Terrorism & Insurgency
Will Hartley – IHS Jane’s Terrorism & Insurgency Monitor
06 November 2015
A rocket attack by a Shia militia near the Iraqi capital Baghdad on 29 October targeted members of an Iranian militant group
Twenty-three members of Iranian anti-government militant group Mujahideen-e-Khalq (MEK), which has been based in Iraq since the 1980s, were reportedly killed on 29 October when at least 15 rockets were fired into Camp Hurriya (or Camp Liberty, the former United States military base) outside Iraq’s Baghdad International Airport. A further 30 members of the group were reported wounded in the barrage at the camp, where around 2,200 MEK cadres and their dependents are currently cantoned.

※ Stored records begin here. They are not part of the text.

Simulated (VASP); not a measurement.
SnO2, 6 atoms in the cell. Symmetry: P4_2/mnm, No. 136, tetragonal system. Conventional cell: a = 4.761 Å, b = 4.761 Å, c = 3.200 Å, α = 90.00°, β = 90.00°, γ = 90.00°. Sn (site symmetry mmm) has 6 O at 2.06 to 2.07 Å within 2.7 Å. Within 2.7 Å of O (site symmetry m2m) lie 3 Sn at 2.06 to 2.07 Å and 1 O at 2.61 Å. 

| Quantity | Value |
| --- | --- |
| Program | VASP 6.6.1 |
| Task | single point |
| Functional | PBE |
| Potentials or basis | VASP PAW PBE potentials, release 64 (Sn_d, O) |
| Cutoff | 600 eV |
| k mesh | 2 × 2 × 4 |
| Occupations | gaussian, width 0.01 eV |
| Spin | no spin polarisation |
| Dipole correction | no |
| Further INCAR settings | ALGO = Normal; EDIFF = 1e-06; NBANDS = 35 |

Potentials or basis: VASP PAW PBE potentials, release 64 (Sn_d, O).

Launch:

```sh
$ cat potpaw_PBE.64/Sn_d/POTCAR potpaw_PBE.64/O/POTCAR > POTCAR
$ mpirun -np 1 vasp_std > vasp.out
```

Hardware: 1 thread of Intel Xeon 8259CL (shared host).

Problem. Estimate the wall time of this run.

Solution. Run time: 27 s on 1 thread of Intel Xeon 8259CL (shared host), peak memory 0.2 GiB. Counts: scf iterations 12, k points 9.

The aftermath of the rocket attack at Camp Hurriya near the Iraqi capital Baghdad on 29 October 2015
Since demobilizing in 2003 following the US-led invasion of Iraq, MEK has been the subject of periodic such attacks, particularly since being relocated to Camp Hurriya in 2012, and the latest attack has prompted renewed criticism of the slow progress being made by the US-backed United Nations resettlement programme, which has left the group’s fighters and their families in limbo for more than a decade.
This criticism has recently been sharpened by concerns regarding the increasingly assertive role being played in Iraq by Iranian-backed Shia militias.